Wouldn’t it be great if the U.S. had a heat map of the entire financial system that could alert it to vulnerabilities and approaching calamities before a global crisis struck?
While members of Congress squabble over a move in the House to erode provisions of the Dodd-Frank Wall Street Reform and Consumer Protection Act, a 64-year-old Wall Street veteran and MIT-trained economist named Richard Bookstaber is quietly working on an ambitious project that aims to do just that. “Most people in government don’t even know this is going on right now,” Bookstaber tells Newsweek of his work at the U.S. Treasury Department’s Office of Financial Research (OFR).

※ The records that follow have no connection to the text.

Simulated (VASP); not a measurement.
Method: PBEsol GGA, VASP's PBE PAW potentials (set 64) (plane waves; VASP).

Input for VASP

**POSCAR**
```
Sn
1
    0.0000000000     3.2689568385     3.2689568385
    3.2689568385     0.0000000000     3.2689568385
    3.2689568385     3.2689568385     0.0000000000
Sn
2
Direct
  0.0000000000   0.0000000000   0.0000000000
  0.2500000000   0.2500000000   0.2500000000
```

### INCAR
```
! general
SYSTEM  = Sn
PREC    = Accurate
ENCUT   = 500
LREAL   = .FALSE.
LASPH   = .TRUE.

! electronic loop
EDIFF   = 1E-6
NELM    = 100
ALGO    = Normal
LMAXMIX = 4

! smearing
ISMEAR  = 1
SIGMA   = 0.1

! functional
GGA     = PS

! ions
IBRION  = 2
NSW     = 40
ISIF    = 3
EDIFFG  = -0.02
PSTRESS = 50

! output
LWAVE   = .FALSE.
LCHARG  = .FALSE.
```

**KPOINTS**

Using what are called “agent-based models,” Bookstaber’s project focuses on how the actions of individual agents—such as banks or traders on Wall Street—create chain reactions that cascade through a much wider ecosystem in ways that can threaten the global economy. “One of the earlier and simpler inspirations for agent-based modeling was looking at the migrating of birds,” Bookstaber says. “It’s not like they decide, ‘Hey guys, let’s make this V-shaped pattern.’ The birds are acting relative to the bird next to them. They’re in these patterns that can change in a second, and they just shift in a different direction. If you have a bird acting based on what the other birds are doing, you get this very complex, group-based behavior.”